ECONOMYNEXT – Sri Lanka’s cabinet of ministers had approved swaps of up to two years to cover foreign exchange risks of investors in rupee bonds of up to a billion dollars, the state information office said.
The Monetary Board of the central bank had approved the provision of foreign exchange cover between one to two years for foreign investors in rupee government securities and unspecified other sectors.
The cover will apply for new investments between 25 million and 1,000 billion dollars.
The buy/sell swap will be carried out at the same exchange rate by the commercial banks selling and buying foreign exchange to the investor.
Any losses incurred by the central bank in the process will be set off against the future profit transfers to the Treasury, making it a fiscal cost.
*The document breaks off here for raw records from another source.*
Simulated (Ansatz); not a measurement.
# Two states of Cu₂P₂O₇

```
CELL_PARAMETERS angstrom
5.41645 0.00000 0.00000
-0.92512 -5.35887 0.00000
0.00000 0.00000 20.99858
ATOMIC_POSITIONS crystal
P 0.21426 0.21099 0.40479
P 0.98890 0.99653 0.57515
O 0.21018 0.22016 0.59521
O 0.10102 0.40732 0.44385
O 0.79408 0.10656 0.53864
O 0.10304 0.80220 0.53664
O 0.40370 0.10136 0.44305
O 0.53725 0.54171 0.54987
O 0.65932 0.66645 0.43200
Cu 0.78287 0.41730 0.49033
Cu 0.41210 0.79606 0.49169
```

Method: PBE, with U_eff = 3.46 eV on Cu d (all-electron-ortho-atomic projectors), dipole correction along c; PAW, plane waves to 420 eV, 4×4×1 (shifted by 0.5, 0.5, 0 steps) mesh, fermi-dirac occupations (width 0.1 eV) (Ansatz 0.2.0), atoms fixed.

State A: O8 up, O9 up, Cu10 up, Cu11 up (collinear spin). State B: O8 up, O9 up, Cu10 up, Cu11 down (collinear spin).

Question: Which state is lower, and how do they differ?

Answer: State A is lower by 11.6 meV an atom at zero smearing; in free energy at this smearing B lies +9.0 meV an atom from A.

Foreign investments in Sri Lanka rupee bonds fell from over 450 billion rupees to around 12 billion rupees over the past five years as the rupee depreciated sharply amid monetary instability coming from the lack of a stable anchor.
The rupee fell from 131 to the US dollar from 2015 under a so-called ‘flexible exchange rate (a discretionary external anchor) and flexible inflation targeting (a discretionary domestic anchor), which was enforced with call money rate targeting with excess liquidity as domestic credit picked up.
By allowing overnight rates to fluctuate within a wide band, depreciation can be reduced and without a ceiling rate completely eliminated.
By giving a swap the authorities will be providing a ‘convertibility undertaking’ for two years to foreign investors.
When the central bank of Sri Lanka was set up in the style of several Latin American soft-pegs ending a currency board (full forex cover for all domestic and non-resident economic players) it was not envisaged that the rupee will fall.
An objective at the time was that the external value of the rupee will be maintained. However liquidity injections – especially pro-cyclical injections when domestic credit picked up – the rupee fell and forex controls were imposed. Economists call this the impossible trinity of monetary policy objectives.